[swift-evolution] [swift-evolution-announce] [Review] SE-0027 Expose code unit initializers on String

Patrick Gili gili.patrick.r at gili-labs.com
Tue Feb 16 07:15:41 CST 2016


Hi Zach,

On your advice, I went back and read the sections of the Swift book relating to Strings and Characters. While it is easy to see that a String is a "linked list of text-isa things" or a "collection of Characters", I do not see anything that encourages a developer to treat a String as a "bag of bytes". I would not misinterpret the section on "Unicode Representations of Strings" as a "bag of bytes". Perhaps you can show be more specific and quote some text that gives you this impression.
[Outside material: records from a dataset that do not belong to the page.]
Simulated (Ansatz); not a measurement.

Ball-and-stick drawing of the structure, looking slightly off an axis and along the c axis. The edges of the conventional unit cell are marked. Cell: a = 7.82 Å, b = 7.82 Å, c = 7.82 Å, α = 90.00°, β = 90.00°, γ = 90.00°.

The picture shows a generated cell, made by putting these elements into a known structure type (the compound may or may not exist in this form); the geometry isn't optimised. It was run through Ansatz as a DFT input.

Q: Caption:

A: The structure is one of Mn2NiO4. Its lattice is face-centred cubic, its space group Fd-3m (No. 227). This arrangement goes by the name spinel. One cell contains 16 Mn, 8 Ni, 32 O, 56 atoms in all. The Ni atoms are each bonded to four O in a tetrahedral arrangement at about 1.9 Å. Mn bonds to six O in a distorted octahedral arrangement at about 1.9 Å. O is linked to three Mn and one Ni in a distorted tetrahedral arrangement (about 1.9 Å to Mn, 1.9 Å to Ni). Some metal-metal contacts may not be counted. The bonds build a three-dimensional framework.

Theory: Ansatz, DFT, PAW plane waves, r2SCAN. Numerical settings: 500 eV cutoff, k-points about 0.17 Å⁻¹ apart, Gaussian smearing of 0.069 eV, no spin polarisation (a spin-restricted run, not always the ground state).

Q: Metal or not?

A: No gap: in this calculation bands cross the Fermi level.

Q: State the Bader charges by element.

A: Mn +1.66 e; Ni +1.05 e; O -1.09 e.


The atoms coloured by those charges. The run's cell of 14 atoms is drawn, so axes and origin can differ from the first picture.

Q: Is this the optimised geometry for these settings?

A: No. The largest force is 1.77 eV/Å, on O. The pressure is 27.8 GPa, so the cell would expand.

I would argue that these methods decrease the safety of a String and that they do indeed change the contract of the API design. If an application opens a truly binary file (e.g., something that was encrypted or a executable) and you initialize a String using these contents, I would argue that the String does not hold valid characters, and hence the value of the String is not a string-value.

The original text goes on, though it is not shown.